Huck wrote,
Filelfo wrote only a longer letter and mentioned Zoroaster, as far I understand it.
Here is the passage from Filelfo, which I lifted from Ross’s earlier post. After that is Google’s translation, very garbled but perhaps you will get some sense out of it, until a better translation is available. Then I have a couple of actual quotes from Plethon, in English and Greek, for comparison:
Et huius quidem ideae inventor omnium primus, quotquot aut in Ionica aut in Italica claruissent philosophia, Pythagoras fuisse perhibetur. Secutus is quidem Zoroastren, qui bellum Troianum, ut Plutarchus refert, annis quinque millibus antecessit. Pythagoras enim ut caeteros omnis suae tempestatis, homines, formae venustate, atque praestantia mirifice adeo antecelluit, ut pro Appolline haberetur, ita divina quadam ingenii bonitate atque sciendi studio, cunctis mortalibus superior fuit. Quapropter ubi universam peragrasset Europam, quo undique, quicquid scitu dignum animadvertebat, acciperet, ductus tandem illustri fama sacerdotum, atque prophetarum, Aegyptiorum, profectus in Aegyptum, ubi simul cum lingua omnem illorum sapientiam didicisset, illud etiam intelligere visus est, Aegyptios eximiam omnem disciplinam a Magis, qui a Zoroastre fluxerunt, hausisse. Quare ad Chaldaeos se contulit, quo et Chaldaeos audiret qui astrologiae gloria habebantur insignes, et Magis quos apud illos versari acceperat congrederetur. Magorum igitur diuturna usus consuetudine non obscure intelligere visus est unum Zoroastren Persen, ut antiquissimum philosophorum omnium, ita etiam acutissimum, sapientissimumque fuisse. Quare ex illa hora, Zoroastris philosophiam amplexus est. Quam postea Plato quoque Pythagoreis usus et auctoribus et doctoribus est secutus. Manarunt in quam ab ipso usque Zoroastre philosopho, quae sapienter et peracute de Idea, scripta a Platone referuntur.
Google:
And this is for the inventor of ideas first of all, as many as, or in Italian or in claruissent Ionian philosophy, Pythagoras said to have been. Zoroastren he followed the war Trojan, as Plutarch relates, thousands of five years in advance. For all the rest of his storm as Pythagoras, men, the forms of beauty, and excellence are superior to so wonderfully, so that for Apollo should be, so the divine goodness, and of knowing a certain wit and zeal, and all mortals and the better one. Wherefore, where the whole of Europe and stores, which on every side, whatever worthy of observing knowledge, He should receive, at length, led by the illustrious reputation of the priests, and prophets, of the Egyptians, set out for Egypt, where at the same time with the language and knew all their wisdom, it was seen also to understand, all the Egyptians exceptional discipline from the Magi, who, from the Zoroastre gushed out, imbibed. Why he went to the Chaldeans, which he heard and the Chaldeans, who were distinguished for the glory of astrology, and more conversant with those whom he had received congrederetur. Magi, therefore, was seen for a long time to understand the use of custom is one Zoroastren Perses not obscurely, as the most ancient philosophers of all, so even the sharpest, sapientissimumque to have been. Wherefore from that hour, Zoroastris philosophy embraced. How authors and teachers, use, and after him Plato Pythagoras also followed. By him until Zoroastre Manarunt into which the Philosopher, which wisely and VERY SHARPLY of the Idea, written by Plato they are referred.
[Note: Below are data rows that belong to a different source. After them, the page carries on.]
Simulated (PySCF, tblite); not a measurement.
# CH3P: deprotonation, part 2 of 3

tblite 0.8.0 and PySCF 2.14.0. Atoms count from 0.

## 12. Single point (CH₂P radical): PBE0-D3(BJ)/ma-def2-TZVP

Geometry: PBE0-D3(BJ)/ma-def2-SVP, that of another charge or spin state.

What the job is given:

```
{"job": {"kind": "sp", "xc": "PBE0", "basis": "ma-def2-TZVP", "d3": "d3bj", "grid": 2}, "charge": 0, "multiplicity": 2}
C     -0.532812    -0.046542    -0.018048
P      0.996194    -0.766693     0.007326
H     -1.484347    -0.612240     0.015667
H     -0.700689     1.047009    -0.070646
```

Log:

From an online Latin dictionary I get: Claruissent = related to “clarified”; Manarunt = flowed.
Now compare this to Plethon. Here are two pages from “Pletho’s Calendar and Liturgy,” by Milton V. Anastos, in
Dumbarton Oaks Papers 4 (1948), pp. 183-305. It is from Part II, “Pletho and Islam,” section VI, “Pletho and Zoroaster.” I post the actual pages because it has the Greek (for Ross).
http://1.bp.blogspot.com/-Dkg2_fWmBT4/TorEx_sVOdI/AAAAAAAADkk/98jvbjhLTLk/s1600/Anastos280.jpg
http://2.bp.blogspot.com/-egnAAI_groc/TorExyqq71I/AAAAAAAADks/aFko4bf9FHg/s1600/Anastos281.jpg
Anastos’ sentence at the bottom of p. 281 ends on p. 282 with “...the Magi.” The sentence has a footnote, #490 “Festugiere, op. Cit. (n. 482 supra), 20-44. That book is
La revelation d’Hermes Trismegiste, I, (Paris 1944).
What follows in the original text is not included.